Wonderfully syncopated and sunny Street Dreams piece the Egberto Gismonti tribute of Lyle Mays’ ‘Chorinho’ is one of a strand of Mays connections interpreted on The Lively Air.

One of the Mays associated pieces chosen is ‘Chorinho’ from 1988’s Street Dreams that has been interpreted by others since including Renee Rosnes and Bill Charlap on their Blue Note album of four handers, Double Portrait – the one with the gorgeous cover art painting of Marc Chagall’s reproduced.

The other Mays connection is a treatment of the staggeringly beautiful ‘Close to Home’ aka ‘Quem é Você’ sung in Portuguese by Johnson. The piece was on Mays’ 1986 debut, the New York studio album Lyle Mays issued by Geffen that had people like Bill Frisell, Billy Drewes, the Weather Report Black Market percussionist Alex Acuña and fellow instrumentalist Naná Vasconcelos – who played with Egberto Gismonti on such albums as 1977’s Dança das cabeças – on it.
It was only after Mays died in 2020 that Johnson discovered the song’s Portuguese lyrics by Luiz Avellar. The song extensively reworked by both Mays and by Johnson had been recorded by Milton Nascimento in the 1990s on the influential-on-Wayne Shorter Brazilian polymath’s O Planeta Blue na Estrada do Sol.
It’s not only voice that appeals and Johnson has a spectacularly clear and engaging soprano voice that isn’t afraid to soar and swoop and tackle difficult ideas. Because it’s also the presence of a fine six pack of musicians and the integrity of Johnson’s compositional compass they navigate so deftly that impresses. For group play turn particularly to the setting of Joni Mitchell’s ‘Help Me.’ You won’t guess that it is the Court and Spark piece from the 1970s at first.

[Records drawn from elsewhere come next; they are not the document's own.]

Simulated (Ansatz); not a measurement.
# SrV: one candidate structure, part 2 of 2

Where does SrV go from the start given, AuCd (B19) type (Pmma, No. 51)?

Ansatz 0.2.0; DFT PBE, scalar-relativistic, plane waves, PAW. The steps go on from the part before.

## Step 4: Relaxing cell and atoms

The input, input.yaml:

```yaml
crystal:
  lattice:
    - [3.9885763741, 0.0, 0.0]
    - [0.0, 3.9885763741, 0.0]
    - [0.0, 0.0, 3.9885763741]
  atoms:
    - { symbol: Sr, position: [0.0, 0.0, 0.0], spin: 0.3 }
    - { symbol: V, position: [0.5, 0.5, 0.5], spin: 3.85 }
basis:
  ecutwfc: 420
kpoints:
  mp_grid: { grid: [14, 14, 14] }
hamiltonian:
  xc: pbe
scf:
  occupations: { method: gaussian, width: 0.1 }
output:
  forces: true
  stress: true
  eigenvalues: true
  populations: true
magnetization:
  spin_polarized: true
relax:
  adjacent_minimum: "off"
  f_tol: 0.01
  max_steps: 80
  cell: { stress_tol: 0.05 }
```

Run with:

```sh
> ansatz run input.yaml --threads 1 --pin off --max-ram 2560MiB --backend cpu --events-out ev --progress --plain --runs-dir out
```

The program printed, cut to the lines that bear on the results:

I liked too the treatment of the setting of the Theodore Roethke poem ‘The Waking’ that Kurt Elling sang so vividly on his glorious Nightmoves (2007).

Tuppenny ha’pworth

I first became aware of Johnson’s work circa the brilliant Eberhard in 2021. This was released after Mays’ death in 2020. Johnson sings magically on this incredibly moving marimba flavoured piece that was named for Eberhard Weber, the monumental The Colours Of Chloë German jazz bassist also known for his work with Jan Garbarek as well as very differently on recordings by Kate Bush, notably the ‘Wuthering Heights’ diva’s stunning Hounds of Love of the mid-1980s.

Both bassist Matt Aronoff and drummer Jay Sawyer contribute strongly to key pieces of Johnson’s on this latest. Also notable is Alex LoRe’s bass clarinet work in the blend.

The style overall is chamber jazz but there’s no real need to be reductive about labelling it as such and other interpretations of the bracket in which it is contained within are possible. Johnson also includes her brother Gentry Johnson’s piece ‘I’ll Never Need To Know.’ 

A great vocals record of skill and technical strength, obvs – in that regard only Jo Lawry’s in recent years on the incredible Acrobats comes close in terms of sheer inventiveness and pushing the art of jazz vocals on again.

But above all there is a humanity to The Lively Air and a zestfulness and great spirit that makes the difficult seem easy and that transports the listener into another far better world than the vale of tears we all inhabit but do not want to dissolve into. Art like this incalculably helps such a desire for imaginative escapology and that most Metheny & Mays-esque of words, an offramp.